7. The Great Karoo Desert
The Karoo is South Africa’s largest ecosystem, 100,000 sq km that supports a diverse range of species including springbok and the zebra-like quagga. The terrain is spectacular. At the Valley of Desolation, the open ground falls away to reveal an eerie collection of bizarre dolomite pinnacles. For respite from the heat check out Knysna, a dazzling lagoon town in the shadow of the Outeniqua Mountains, where a clutch of artists, restaurateurs and hippies have infused the town with a hospitable arty vibe. For the brave, Oudtshoorn is one of the best places for a shot of high-speed ostrich riding. The Karoo is easily reached from Cape Town – simply point the car north on the N1 highway and keep going for 500km; www.sanparks.org.

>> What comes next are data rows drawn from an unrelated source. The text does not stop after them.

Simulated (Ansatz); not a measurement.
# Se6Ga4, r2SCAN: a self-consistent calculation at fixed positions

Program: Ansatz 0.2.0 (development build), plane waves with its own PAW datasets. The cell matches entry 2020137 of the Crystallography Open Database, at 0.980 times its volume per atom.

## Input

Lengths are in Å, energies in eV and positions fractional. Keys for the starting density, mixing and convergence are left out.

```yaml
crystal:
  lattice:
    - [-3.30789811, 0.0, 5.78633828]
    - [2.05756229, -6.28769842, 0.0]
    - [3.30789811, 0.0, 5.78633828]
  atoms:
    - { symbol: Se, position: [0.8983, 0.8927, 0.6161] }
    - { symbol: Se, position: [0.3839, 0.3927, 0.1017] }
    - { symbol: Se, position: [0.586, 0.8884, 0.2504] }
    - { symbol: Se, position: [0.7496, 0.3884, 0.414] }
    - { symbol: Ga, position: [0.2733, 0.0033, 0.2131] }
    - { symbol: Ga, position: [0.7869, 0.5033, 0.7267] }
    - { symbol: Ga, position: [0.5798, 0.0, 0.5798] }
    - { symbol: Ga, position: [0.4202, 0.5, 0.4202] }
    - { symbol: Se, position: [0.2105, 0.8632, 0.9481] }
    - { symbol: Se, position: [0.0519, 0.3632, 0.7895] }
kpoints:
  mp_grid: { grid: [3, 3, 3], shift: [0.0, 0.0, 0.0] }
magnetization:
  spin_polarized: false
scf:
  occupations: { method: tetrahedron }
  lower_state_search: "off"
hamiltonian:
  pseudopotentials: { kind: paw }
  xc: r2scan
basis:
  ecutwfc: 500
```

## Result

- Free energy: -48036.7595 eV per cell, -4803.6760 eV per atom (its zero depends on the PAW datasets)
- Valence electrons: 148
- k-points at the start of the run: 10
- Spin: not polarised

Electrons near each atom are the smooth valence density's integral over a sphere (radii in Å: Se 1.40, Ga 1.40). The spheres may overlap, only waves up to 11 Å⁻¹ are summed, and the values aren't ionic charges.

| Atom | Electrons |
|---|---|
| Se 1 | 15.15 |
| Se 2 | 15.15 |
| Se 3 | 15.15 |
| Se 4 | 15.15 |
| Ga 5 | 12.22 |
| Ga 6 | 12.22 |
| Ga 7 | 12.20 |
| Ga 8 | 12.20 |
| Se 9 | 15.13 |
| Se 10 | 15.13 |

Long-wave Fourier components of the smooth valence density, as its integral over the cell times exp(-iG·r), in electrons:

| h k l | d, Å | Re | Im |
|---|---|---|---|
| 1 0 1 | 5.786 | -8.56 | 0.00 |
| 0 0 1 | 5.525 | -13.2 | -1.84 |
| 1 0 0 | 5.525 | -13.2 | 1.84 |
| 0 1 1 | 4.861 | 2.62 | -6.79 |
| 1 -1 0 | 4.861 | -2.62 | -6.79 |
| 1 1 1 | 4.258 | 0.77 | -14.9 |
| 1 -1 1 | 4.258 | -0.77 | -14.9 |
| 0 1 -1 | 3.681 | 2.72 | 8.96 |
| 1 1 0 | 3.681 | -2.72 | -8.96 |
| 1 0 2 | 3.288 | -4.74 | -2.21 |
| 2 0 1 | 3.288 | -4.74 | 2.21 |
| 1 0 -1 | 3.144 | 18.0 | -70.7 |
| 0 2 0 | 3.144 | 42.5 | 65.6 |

8. Adventure sports on the Cape
The Cape Town region offers some of South Africa’s wildest challenges – enough to satisfy the appetite of the wildest adrenaline junkies. Charge down Tokai Forest’s cycling trails, abseil off Table Mountain, try sandboarding in the idyllic Atlantis Hills or give yourself the ultimate aerial view as you leap from a plane at 3000m. If that sounds a bit lightweight, then pull on your wetsuit and head to Gansbaai, the ‘Great White Shark Capital of the World’, where you’ll come face to face with the ocean’s most feared killer. The steel bars of your diving cage will suddenly seem unnervingly flimsy. Shark diving is Gansbaai’s pièce de résistance – several outfits will pop you in a cage and scare your pants off for around R1200 (US$135); www.sharkbookings.com.
Tucked away in the northern reaches of South Africa is Maputaland, a magical area of Indian Ocean coastline hidden away between Mozambique and Swaziland. The stretch between Greater St Lucia Wetlands and Kosi Bay Nature Reserve is the definitive example of coastal paradise, where endless white beaches with foaming surf offer prime views of nesting leatherback turtles and migrating whales. Inland, hippos roam free and the skies are filled with hundreds of bird species, including the spectacular southern-banded snake-eagle and purple-banded sunbird. Richly diverse, strikingly beautiful and endearingly tranquil, you might never want to leave. Kosi Bay is South Africa’s most fertile turtle-nesting site – visit in October to February to see leatherbacks lay their eggs on the wonderful beaches.
10. Hluhluwe-Imfolozi Park
Kruger National Park might be South Africa’s best-loved safari experience, but Hluhluwe-Imfolozi is the country’s oldest and makes a great place to spot the ‘Big Five’ – lion, buffalo, rhino, elephant and leopard. Located in the western region of KwaZulu-Natal, the park covers a stonking 96,000 hectares and supports over 300 bird species, as well as more unusual critters such as nyala, duiker, reedbuck and the super-hairy bushpig. Whether you go it alone, join a tour, slum it under canvas or pitch up at a luxury bush camp, this is the definitive safari experience. Luxury lodge, self-catering or under canvas – there’s more than one way to get acquainted with the weird and wonderful wildlife; www.nature-reserve.co.za; accommodation from R230 (US$25) per person.